Whether you are installing a new bathtub or repairing an old one, bathtub drains need attention from time to time. Overflows rust out. The stopper mechanism can break from age. Old gaskets and seals may begin to leak. Whatever the reason, replacing a bathtub drain is job you can do yourself if you have a small amount of plumbing skill.
Begin the job by locating the access panel to the bathtub plumbing.
If you have a free standing tub, this is not an issue. However, most homes have bathtubs that are built into the house. Usually, there is an access panel on the wall that the tub rests against where the plumbing is located. It frequently is at the back of a closet in the adjoining bedroom. If there is no access panel, you will have create one.
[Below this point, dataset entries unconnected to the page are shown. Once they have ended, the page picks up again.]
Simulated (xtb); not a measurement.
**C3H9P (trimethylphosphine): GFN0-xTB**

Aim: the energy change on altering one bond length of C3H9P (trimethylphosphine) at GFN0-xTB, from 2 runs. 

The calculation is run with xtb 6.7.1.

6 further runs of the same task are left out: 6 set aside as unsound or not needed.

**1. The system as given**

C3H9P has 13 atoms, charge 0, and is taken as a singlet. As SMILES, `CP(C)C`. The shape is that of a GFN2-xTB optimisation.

Use a small saw like a keyhole saw to open up the wall so that you can reach the bathtub plumbing fixtures.
This will work best if you can locate the studs in this wall. Cut the opening near the floor directly behind the tub fixtures that reaches from one stud to the other. You will need an opening about 20 inches long. Try to cut the drywall all in one piece. That way you can use it to close the panel when you are finished installing the drain. Set the piece of drywall aside and make sure that you have a clear access to the plumbing and the underside of the bathtub. If you missed, you will get to learn how to repair drywall after you locate the plumbing.
Looking from the back of the tub, you should be able to easily see the bathtub drain.
It will look like about a two-inch tube running from the overflow down and under the tub. Go into the bathroom and unscrew the cover for the overflow tube. If it has a mechanical stopper, you should be able to pull what is left of it through the opening in the tub. The lower part of the drain should be held in place with a screw that you can remove. Lift the screen away from the drain. Clean off any old gaskets or sealer at both the overflow and the drain opening.
Return to the access panel and pull the drain loose from the tub.
Do not get too carried away with this. The drain is still attached to your house plumbing. You just want to make sure that the drain is completely loose from the bathtub. The drain should have a tube running from it to connect into the house plumbing. Look for a large metal or plastic nut that holds it together at the point where the bathtub drain meets the other plumbing. This may be under the tub or in the basement or crawl space of the house.
Unscrew the nut to release the tub drain from the plumbing.
You may need a pipe wrench to do this. However, these can often be released by hand. Be gentle with the pipes in the house. You do not want to expand your plumbing job by damaging other pipes. The drain should be able to be lifted out of the plumbing or the plumbing pipes pushed away from the drain. This should fully release the bathtub drain to be removed.
Compare the old drain to the new one.
You want to make sure that it is exactly the same size and design. Ease the new bathtub drain into place. Slide it inside the house plumbing, but do not tighten the nut. Align the overflow and drain tubes up with the tub openings. When they are in position, return to the bathroom.
Slide the stopper mechanism into the tube and fasten the overflow cover and gasket into place.
Do not fully tighten these screws yet. Put the drain cover in place with the appropriate gasket and screw. Tighten this screw until it is just snug. Finish tightening the overflow cover.
Return to the access panel and finish tightening the nut on the plumbing pipes.
Make sure that the covers are secure and tight on the tub. The bathtub drain should not be able to be moved if everything is secure. Run about an inch of water into the tub and check for leaks. If you have any, try tightening the drain a little. This should take care of it. Test your stopper to make sure that it works. These rarely have an issue because they are made to fit at the factory. Repair the access panel by framing it in or tacking it into place.